The TMX Market Centre in Toronto was photographed on Wednesday, September 11, 2024. (Photo credit: Paige Taylor White / The Canadian Press)


July 28, 2025 Tags:

Exchange-traded funds, or ETFs, have seen a massive rise in popularity, especially among individual investors looking for simple and low-cost ways to grow their money. But is it wise to build your entire portfolio around ETFs? Financial experts believe it’s possible—as long as you know what you’re doing.

Jonathan Rivard, a general principal at Edward Jones, points out that putting 100% of your investments into ETFs can be a solid plan. The key is to truly understand what each ETF contains and how it fits into your overall strategy.

“Some ETFs are balanced with a mix of stocks and bonds. Others focus only on specific industries,” said Rivard. “The real question is: What are you actually holding? And if you own several ETFs, how do they work together?”

Too often, investors assume that owning multiple ETFs guarantees diversification. But without a closer look, you could end up with too much of the same thing, just in different wrappers.

Prerna Mathews, vice-president of ETF product strategy at Mackenzie Investments, agrees. She recommends looking beyond just Canadian and U.S. exposure. “Think broader,” she said. “Include global markets, different asset classes like fixed income or real assets, and even thematic or alternative ETFs.”

Mathews also suggests mixing different investing styles. While index-based ETFs are common, pairing them with actively managed or low-volatility ETFs can give your portfolio more balance and smoother returns over time.

Time matters, too. Younger investors with longer timelines might lean toward growth-heavy ETFs that carry more risk but also offer higher potential returns. For those closer to retirement, more conservative options with steady income may be better.

When it comes to bonds and fixed income, Mathews explains that not all ETFs are the same. Some focus on short-term yields, while others take a long-term approach. Short-term bonds, for instance, can offer strong returns with less risk than long-term ones.

“If you’re aiming for stability, short-term fixed income ETFs are worth looking into,” she said. “But over the long run, broader bond ETFs still have their place in most portfolios.”

For those looking to simplify, asset allocation ETFs are gaining traction. These bundle several ETFs into one, offering exposure to various markets and asset classes. They’re often favoured by investors who prefer a hands-off approach.

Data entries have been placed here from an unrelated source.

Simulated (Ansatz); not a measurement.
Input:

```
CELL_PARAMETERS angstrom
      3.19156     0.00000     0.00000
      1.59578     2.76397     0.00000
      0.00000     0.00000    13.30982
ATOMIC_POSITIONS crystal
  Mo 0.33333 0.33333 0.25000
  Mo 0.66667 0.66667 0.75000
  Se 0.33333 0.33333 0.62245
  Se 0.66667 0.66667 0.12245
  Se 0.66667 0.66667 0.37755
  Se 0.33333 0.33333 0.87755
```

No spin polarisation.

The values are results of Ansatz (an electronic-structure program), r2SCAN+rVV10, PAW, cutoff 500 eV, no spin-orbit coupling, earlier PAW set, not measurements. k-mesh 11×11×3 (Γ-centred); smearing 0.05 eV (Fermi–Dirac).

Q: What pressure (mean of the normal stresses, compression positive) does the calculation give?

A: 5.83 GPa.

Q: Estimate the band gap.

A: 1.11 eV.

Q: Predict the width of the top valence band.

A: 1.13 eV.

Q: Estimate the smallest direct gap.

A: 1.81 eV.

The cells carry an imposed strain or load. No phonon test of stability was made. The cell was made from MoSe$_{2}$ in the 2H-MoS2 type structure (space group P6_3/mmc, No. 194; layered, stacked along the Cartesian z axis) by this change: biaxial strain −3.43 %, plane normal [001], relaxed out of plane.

However, Mathews warns against going too far in the name of diversification. Owning too many ETFs—or overlapping ones—can create hidden risks. For example, buying a Canadian equity ETF and an asset allocation ETF with a large Canadian portion might lead to heavier local exposure than intended.

And since financials make up nearly 30% of Canada’s TSX index, combining a TSX-based ETF with another focused on Canadian banks could overload your portfolio with similar holdings.

“The problem isn’t just owning a lot,” Mathews said. “It’s owning too much of the same thing without realizing it.”